Ground Reaction force prediction


Motion capture data is often recorded without force plates. In traditional inverse dynamics, this would make it impossible to perform a dynamic analysis. However, AnyBody has the possibility to predict ground reaction forces (GRF), so you can make inverse dynamics models based on recorded motion without GRF force measurement (Fluit et al., 2014; Jung et al., 2014).

GRF prediction relies on conditional contacts added to the feet of the model. The conditional contacts work as force actuators to generate the normal and frictional forces necessary to balance model. Mathematically, the actuators are modeled similarly to muscles, and the muscle recruitment optimization determines the contact forces. The effect is that the model will utilize the ground reactions if that can minimize the muscle activity.

Adding conditional contacts to a model can be rather complex, but we have created an AnyScript class template that makes the process much easier. The class template will generate all the necessary AnyScript code. Thus, adding GRF prediction is similar to adding force plates to a model.

This new functionality is now part of the AnyBody Managed Model Repository (AMMR).

Adding ground force prediction to a model

The GRF example model is already preconfigured to use the GRF prediction. But if you need to add GRF prediction to new model the following outlines the procedure.

Including the class templates

The class template is already included in the AnyMoCap framework, so this step can be skipped. However, when using GRF prediction in other models it is necessary to include the following line at the beginning of the model:

#include "<ANYBODY_PATH_AMMR>/Tools/GRFPrediction/FootPlateConditionalContact.any"

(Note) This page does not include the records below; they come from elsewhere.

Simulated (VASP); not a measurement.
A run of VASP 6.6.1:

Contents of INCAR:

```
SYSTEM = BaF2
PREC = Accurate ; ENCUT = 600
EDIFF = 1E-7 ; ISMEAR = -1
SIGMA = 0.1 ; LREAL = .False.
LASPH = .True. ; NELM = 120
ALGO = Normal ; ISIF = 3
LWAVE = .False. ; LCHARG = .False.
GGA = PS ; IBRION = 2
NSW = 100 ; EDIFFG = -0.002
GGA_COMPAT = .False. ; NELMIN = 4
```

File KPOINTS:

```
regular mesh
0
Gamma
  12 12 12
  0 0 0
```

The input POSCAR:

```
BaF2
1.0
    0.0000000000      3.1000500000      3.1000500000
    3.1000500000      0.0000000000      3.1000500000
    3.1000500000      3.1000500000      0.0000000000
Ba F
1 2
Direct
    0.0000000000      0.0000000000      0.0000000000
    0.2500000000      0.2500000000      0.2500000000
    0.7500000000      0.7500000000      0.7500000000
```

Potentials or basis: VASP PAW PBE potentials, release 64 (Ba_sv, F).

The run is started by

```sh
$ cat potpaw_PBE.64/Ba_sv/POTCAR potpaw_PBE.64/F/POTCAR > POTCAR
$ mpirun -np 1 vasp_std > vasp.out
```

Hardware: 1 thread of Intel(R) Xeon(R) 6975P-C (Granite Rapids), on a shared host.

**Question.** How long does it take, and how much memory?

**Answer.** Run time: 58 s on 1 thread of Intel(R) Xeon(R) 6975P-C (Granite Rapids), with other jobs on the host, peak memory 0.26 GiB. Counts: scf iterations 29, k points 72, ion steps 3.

Adding the GRF prediction classes

In the AnyMoCap models GRF prediction is enabled by setting the following setting:


The next step is to add the class template to generate the AnyScript code for GRF prediction. These classes replaces the Force plate classes in the AnyMoCap model.

// ForcePlateAutoDetection Plate1(
//    PLATE_NO=1,
//     HeightTolerance = 0.07,
//    VelThreshold = 2.2,
// ) = { };

FootPlateConditionalContact GRF_Prediction_Right(
    NODES_FOLDER = FootNodes,
    PLATE_BASE_FRAME = Main.EnvironmentModel.GlobalRef
) = {
    CreateFootContactNodes25 FootNodes(
    ) = {};

See below for more information on the GRF prediction classes.

Setting up new residuals (Hand of God)

Adding conditional contacts to the feet is not enough. The AnyMoCap model comes reactions forces applied to the pelvis. These are the reactions that carry any inconsistencies between the model and force plate data, and they must be removed for ground reaction force prediction.

Instead, we apply another type of residuals to the model, so the solver does not fail if the model fails to balance. These residuals are implemented as recruitment actuators from pelvis to the global reference frame. These actuators are implemented similarly to how muscles work. However, they are very weak, so the recruitment solver will only activate them if nothing else can balance the model.

In the AnyMoCap models the new residuals are activated by default when MOCAP_USE_GRF_PREDICTION is set to ON. So no need to do anything.

In other models the Weak residuals must be added manually, or by including the following file in your model:

Main.ModelEnvironmentConnection  = {
    #include "<ANYBODY_PATH_AMMR>/Tools/GRFPrediction/WeakResiduals.any"

The file WeakResiduals.any does the job of removing the ‘Hand of God’ and adding the new, weak residuals. Again this is handled automatically in the AnyMoCap based models.

Running the model

The model is run in the same way as other models. The only difference is that it now uses GRF prediction instead of force plates data.


It may be necessary to adjust the parameters of the GRF prediction class to obtain a good prediction of the ground reactions. This is especially important around heel strike and toe-off, where the model can have problems.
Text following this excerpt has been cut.